EPFL IC LINX
INR 131
Station 14
CH-1015 Lausanne

E-mail: yanina [dot] shkel [at] epfl [dot] ch

ABOUT

I am a Scientist at École Polytechnique Féraletedérale de Lausanne where I teach and conduct research since December 2019.

Before this I was a research scholar at Princeton University and a postdoctoral fellow at University of Illinois at Urbana-Champaign. I completed my PhD at the University of Wisconsin-Madison in August 2014. Before graduate school I also worked as a developer for Morningstar Inc. where I administered databases containing and processing large amounts of financial data. During graduate school, I also spent time as an intern at 3M Corporate Research Labs where I utilized my background in computation and information sciences for materials and product driven needs of 3M.
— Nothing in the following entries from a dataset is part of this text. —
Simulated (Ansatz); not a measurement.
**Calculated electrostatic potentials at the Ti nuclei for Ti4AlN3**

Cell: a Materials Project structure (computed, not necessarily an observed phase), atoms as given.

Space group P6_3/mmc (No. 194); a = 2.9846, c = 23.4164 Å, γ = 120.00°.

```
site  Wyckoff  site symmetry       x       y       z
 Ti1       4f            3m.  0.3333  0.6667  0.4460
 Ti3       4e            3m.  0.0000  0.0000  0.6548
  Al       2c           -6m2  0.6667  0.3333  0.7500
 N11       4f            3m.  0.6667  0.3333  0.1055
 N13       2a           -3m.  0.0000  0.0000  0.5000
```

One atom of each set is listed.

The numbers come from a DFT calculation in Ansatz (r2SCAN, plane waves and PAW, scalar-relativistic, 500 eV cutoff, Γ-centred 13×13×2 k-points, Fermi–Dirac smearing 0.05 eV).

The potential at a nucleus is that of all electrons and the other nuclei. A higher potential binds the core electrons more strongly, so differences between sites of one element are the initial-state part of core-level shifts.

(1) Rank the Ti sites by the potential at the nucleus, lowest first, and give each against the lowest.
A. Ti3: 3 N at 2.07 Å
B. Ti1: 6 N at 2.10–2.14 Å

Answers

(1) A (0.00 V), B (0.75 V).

My postdoctoral research was supported in part by the NSF Center for Science of Information Postdoctoral Fellowship.

RESEARCH

I am broadly interested in all theoretical aspects of data science; in my work I use tools from {information, learning, coding}-theories, statistics, cryptography, and other areas of applied mathematics. My current research interestes are particularly focused on the followoing topics:

• mathematical models for privacy and secrecy, fundamental limits of privacy-aware information processing systems;
  
• theory of data compression, finite blocklength data compression, universal data compression, private data compression;
  
• secret key generation from common sources of randomness, information-theoretic methods in cryptography;

If you are perspective PhD student interested in coming to EPFL and working with me, please do apply through EDIC and mention my name in your application.

PUBLICATIONS

Recent publications and preprtints:

• Yanina Y. Shkel, and H. Vincent Poor
  A Compression Perspective on Secrecy Measures
  IEEE Journal on Selected Areas in Information Theory, vol. 2, no. 1, pp. 163-176, March 2021
  [LINK]
  
  
• Yanina Y. Shkel, Rick S. Blum, and H. Vincent Poor
  Secrecy by Design With Applications to Privacy and Compression
  IEEE Transactions on Information Theory, vol. 67, no. 2, pp. 824-843, Feb. 2021
  [LINK]
  
  
• Henri Hentilä, Yanina Y. Shkel, and Visa Koivunen
  Secret Key Generation Over Wireless Channels using short Blocklength Multilevel Source Polar Coding
  IEEE International Conference on Acoustics, Speech and Signal Processing (ICASSP), 2021
  [LINK]
  
  Henri Hentilä, Yanina Y. Shkel, Visa Koivunen, and H. Vincent Poor
  On Polar Coding For Finite Blocklength Secret Key Generation Over Wireless Channels
  IEEE International Conference on Acoustics, Speech and Signal Processing (ICASSP), 2020
  [LINK]
  
  

TEACHING

• COM-622: Topics in Information-Theoretic Cryptography Fall 2020, Fall 2021 (EPFL)
  

  This is a theoretical graduate course that will survey the interaction between information theory, cryptography, security, and privacy. This course will mainly focus on questions related to secrecy and information. We will ask very basic theoretical questions like: What is information? What does it mean to keep information secret? How do we model informatoin secrecy mathematically? What kinds of resources (randomness, computation, communication, etc.) are needed to achieve this? Topics covered in the course include perfect secrecy, information-theoretic secret key generation, randomness extraction, information leakage measures like differential privacy, mutual information, as well as some emerging approaches like maximal leakage and perfect privacy.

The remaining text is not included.